Wednesday, May 20. Midweek. Humpday. Yesterday was OK. Still with the air conditioning problems at work. Nothing insurmountable. I would do some work in the 104 fruit stand and then I would go to the 100 fruit stand and chill down for a few minutes. In fact yesterday , was a day where I did very little and it was understood because of the tremendous heat.
Sister Mary Octavian. Last night I told Mike the story of Sister Mary Octavian and how she used to beat me when I was in kindergarten, waiting for Mrs Burson to begin the afternoon sessions. Sister Mary Octavian would walk in and seeing me alone in the classroom, would chase me and when she caught me, would spank me and make me stand behind the television set until Mrs. Burson arrived.
Sister Mary Octavian might have had problems with my brother Brian, who was in her class, and perhaps would take her frustrations with him out on me.

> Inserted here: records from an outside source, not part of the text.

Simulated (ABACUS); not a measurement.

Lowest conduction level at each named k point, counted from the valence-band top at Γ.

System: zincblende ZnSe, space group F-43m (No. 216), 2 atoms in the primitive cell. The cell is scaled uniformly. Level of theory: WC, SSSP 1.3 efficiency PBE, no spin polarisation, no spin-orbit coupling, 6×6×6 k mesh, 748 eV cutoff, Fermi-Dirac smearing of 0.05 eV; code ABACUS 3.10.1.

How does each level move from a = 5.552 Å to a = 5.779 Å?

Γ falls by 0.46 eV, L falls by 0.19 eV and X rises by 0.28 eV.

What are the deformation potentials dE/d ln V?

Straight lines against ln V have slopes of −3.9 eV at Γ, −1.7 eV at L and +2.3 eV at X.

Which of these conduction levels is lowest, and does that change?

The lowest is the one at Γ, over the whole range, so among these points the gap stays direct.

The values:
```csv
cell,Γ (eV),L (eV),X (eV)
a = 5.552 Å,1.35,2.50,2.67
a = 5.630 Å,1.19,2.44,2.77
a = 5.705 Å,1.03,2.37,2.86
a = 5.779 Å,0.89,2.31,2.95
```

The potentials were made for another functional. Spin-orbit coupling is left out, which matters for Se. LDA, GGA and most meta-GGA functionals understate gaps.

Sister Mary Octavian eventually died and her wake was in the Immaculate Conception Cathedral. MY parents were still somewhat involved in my schooling and the parish and so we attended. We walked up the long aisle to her pine coffin. There she was, in her nun’s habit wearing a crown of thorns.
I later learned that Sister Mary Octavian had built her own coffin. My mother had me add her to my nighttime prayers, including her after my family, Mommy, Daddy, Francis, Annemarie, Brian, John (Me), and Sister Mary Octavian. Praying that my tormentor was blessed. Stockholm syndrome by way of the Vatican.
At lunchtime, I like to sit outside my building and have a quick little cigar. The spot is usually empty of people, though yesterday there was some guy I took to be homeless. He was so bothered by my smoking that he gathered his stuff and moved about 20 feet away.
He was there today and as I was sitting down and I told him I was lighting up. He didn’t mind and started talking about cigars as well as all the items he retrieves from the trash of upper-class buildings in the area. His name is Von, and he just talked and talked. IT wasn’t so bad but the solace I sought was not to be found today.
Von lives with his wife in Staten Island and keeps his stuff in a storage facility on Varick Street. His stories were a bit outlandish but I wasn’t going to say anything but every now and then, an “Oh really?” and of course the good old standby, “Wow”.
I finished the little cigar and thanked him for his chat. We will probably cross paths again, now that he’s taking over my usual lunchtime spot.
Von probably pushed his shopping cart around, wherever the spoils of trash could be found.
The air conditioner is working fine. Subtle, not too cold. Tomorrow is the Thursday morning on camera meeting and I think I am prepared for it, though when showtime hits, who knows.
I put on The Running Man movie from last year on. I had recorded it. I hoped MIke would be into it, but it could not compete with his phone. It was good that he spent the night, but it is time for him to go back to his crib. His beloved is supposed to arrive tomorrow, staying until Monday so if that
is the case I won’t be hearing from Mike until next week.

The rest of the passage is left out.